The eighth week: Reflection and goodbyes

Welcome back to my last project update. I still can’t believe the fellowship is over and honestly it feels insane thinking back to the time we started this project and how much we’ve achieved by the end of it. I became aware of DTSF my freshman year from my international mentor and didn’t ever think I was capable enough to carry out my independent project with little knowledge of using technologies. But now that I completed my project, I feel proud and grateful for how far I’ve come. From dancing with a VR robot during lunch breaks to continuously debugging the same code for an entire week, I can safely say it has been a tough but fun ride.

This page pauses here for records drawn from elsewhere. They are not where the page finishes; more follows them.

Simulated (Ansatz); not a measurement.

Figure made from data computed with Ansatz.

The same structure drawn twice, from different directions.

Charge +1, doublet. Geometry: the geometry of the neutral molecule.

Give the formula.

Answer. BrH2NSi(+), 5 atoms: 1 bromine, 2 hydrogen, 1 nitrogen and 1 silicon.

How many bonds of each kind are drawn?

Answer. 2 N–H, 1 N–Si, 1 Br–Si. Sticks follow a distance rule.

The project kicked off by brainstorming ideas. Firstly, I knew I wanted to work with drones. I’ve always wanted to fly one and thought it would be great if I could program it and make it more useful. I came across an article that mentioned mind-controlled drones. I thought this idea of being able to think about moving a drone in a certain direction and making it do exactly was pretty incredible. However, this was too complex and time-consuming for me to execute so I settled on creating a voice-controlled drone instead. Now, let’s talk about how I turned this project idea into reality!


Firstly, I used the DJI Tello EDU drone for my project because it was easily programmable in python. It had pre-built APIs which were pretty flexible to use and small in size that could be easily tested indoors. Then I proceeded to write a program to convert speech commands to text commands so that the drone can receive those text commands and execute them. To do so, I used google’s speech to text API. While this was a decent API, it has some disadvantages too. Sometimes it would give widely inaccurate predictions and the drone would receive a wrong command. Below is an example where I passed a voice command ‘Take-off’ and it thought I said: “steve-o”, “Eva”, or “takeoff”.

To solve this issue, we used an external microphone. I also added a noise cancellation function so that the voice is clear and the API can predict more accurately.

Next step: Operating the drone via laptop. I used the official DJI Tello API to control the drone using my laptop. This part didn’t take a lot of time and I thought was the easiest one. As you keep reading, you will realize how wrong I was. Now at this point, I realized that I needed my laptop to connect to the internet for my speech-to-text API to work but I also needed my laptop’s WIFI to connect to the drone. Both could not be done at the same time. So, I used a USB wifi adapter to create a dual WIFI interface and this issue was resolved.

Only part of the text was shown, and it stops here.